Hiring managers are contineuosly challenged by the task of finding best candidates due to unreasonable demands, short deadlines, and broken or ineffective processes. In a recent webinar entitled “Is Your Recruiting Strategy More Like Go Fish or Minecraft?” hosted by the Recruitment Process Outsourcing Assocaition (RPOA), presenters Beth Miller and Richard Jordan list some of the top challenges that hiring managers currently face. Issues like fewer applicants and a smaller worker pool, tight deadlines due to last-minute recruiting, candidate drop-off, and difficulty finding the best talent available can make a hiring manager’s position a nightmare. Here is a more in-depth view of the top challenges of hiring managers.
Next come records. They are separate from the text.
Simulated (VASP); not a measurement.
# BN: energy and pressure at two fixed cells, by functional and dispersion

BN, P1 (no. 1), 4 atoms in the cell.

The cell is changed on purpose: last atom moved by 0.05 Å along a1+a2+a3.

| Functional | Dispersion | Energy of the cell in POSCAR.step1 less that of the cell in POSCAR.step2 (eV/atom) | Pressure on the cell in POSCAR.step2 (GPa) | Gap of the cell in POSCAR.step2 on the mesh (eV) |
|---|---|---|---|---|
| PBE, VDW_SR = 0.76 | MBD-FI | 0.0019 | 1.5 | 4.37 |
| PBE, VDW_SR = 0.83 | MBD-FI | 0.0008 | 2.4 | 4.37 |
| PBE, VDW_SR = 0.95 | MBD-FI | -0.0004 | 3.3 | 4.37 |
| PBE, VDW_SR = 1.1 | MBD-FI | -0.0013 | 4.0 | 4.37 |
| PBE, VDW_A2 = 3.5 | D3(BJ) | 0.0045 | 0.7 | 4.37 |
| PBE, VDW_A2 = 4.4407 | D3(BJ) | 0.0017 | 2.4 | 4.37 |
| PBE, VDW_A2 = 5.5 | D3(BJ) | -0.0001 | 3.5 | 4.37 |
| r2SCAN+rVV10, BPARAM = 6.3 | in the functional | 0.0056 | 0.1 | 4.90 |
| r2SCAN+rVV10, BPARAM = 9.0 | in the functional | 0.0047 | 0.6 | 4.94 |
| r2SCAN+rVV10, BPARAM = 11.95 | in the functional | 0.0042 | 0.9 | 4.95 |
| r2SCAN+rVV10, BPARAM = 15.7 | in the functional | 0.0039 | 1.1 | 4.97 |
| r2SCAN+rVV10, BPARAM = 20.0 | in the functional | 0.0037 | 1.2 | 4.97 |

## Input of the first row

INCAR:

1. There are fewer job applicants for open positions
With the ongoing economic recovery after the recession, unemployment rates are declining across multiple industries, resulting in fewer applicants for open positions and a more competitive hiring market. As a result, hiring managers need to work twice as hard to fill open positions. This challenge is unlikely to improve; rather, with the upcoming retirement of the baby boomer generation, the workforce will be significantly smaller than it has been in previous years, resulting in still fewer applicants for open positions.
2. Last minute recruiting
Many companies only hire when the need is great – they implement the hiring process reactively instead of proactively sourcing talent, which would allow hiring managers to more easily find the talent they need in an emergency. As a result, hiring managers are judged by increasingly tight and demanding deadlines, while participating in a far more competitive labor environment than existed even five years earlier. Also, hiring processes usually do not work quickly, which means that even after a hiring manager has found a likely candidate, the process of hiring that candidate and onboarding them can cause the hiring manager to miss his or her company-mandated deadlines.3. Drop off of candidates.
3. Drop off of candidates
A side effect of the increasingly scarcity of good talent in the market is that applicants have options. They are unlikely to participate in a hiring and applying process that they do not view as valuing their effort and time. As a result, some companies are experiencing a “candidate drop-off,” which means that candidates abandon their applications to a particular position partway through the process, often from frustration. This phenomenon can be particularly damaging for hiring managers if time and effort was spent on recruiting the candidate in question, only to lose him or her before the process is complete.
4. Managers are unclear on where to find the best talent
Companies have processes for sourcing, interviewing, and hiring applicants for open positions. However, the sourcing processes may not find the best candidates or have the hiring manager search for good candidates in the right places. Valuable time and resources can be spent without any return on investment if managers do not know the right places to look. If this is the case and a hiring manager is coming up against a deadline, he or she may go off process and utilize their own network, with people they trust, to fill the open position. However, doing this can create risks for the company, in terms of regulation, liability, and potential discrimination.
Hiring managers face serious challenges to quickly and effectively performing their jobs and finding the talent their organizations need. Some of these challenges can be directly attributed to broken or outmoded hiring processes. Some challenges, such as the lower unemployment rate, smaller applicant pool, and eventual smaller workforce are market conditions that the hiring manager must adapt to in order to be effective at his or her job. While the market conditions cannot be altered, hiring managers can make a push for a more effective recruiting process. Proactive, straightforward, quick hiring processes would do a great deal to removing the top challenges facing hiring managers.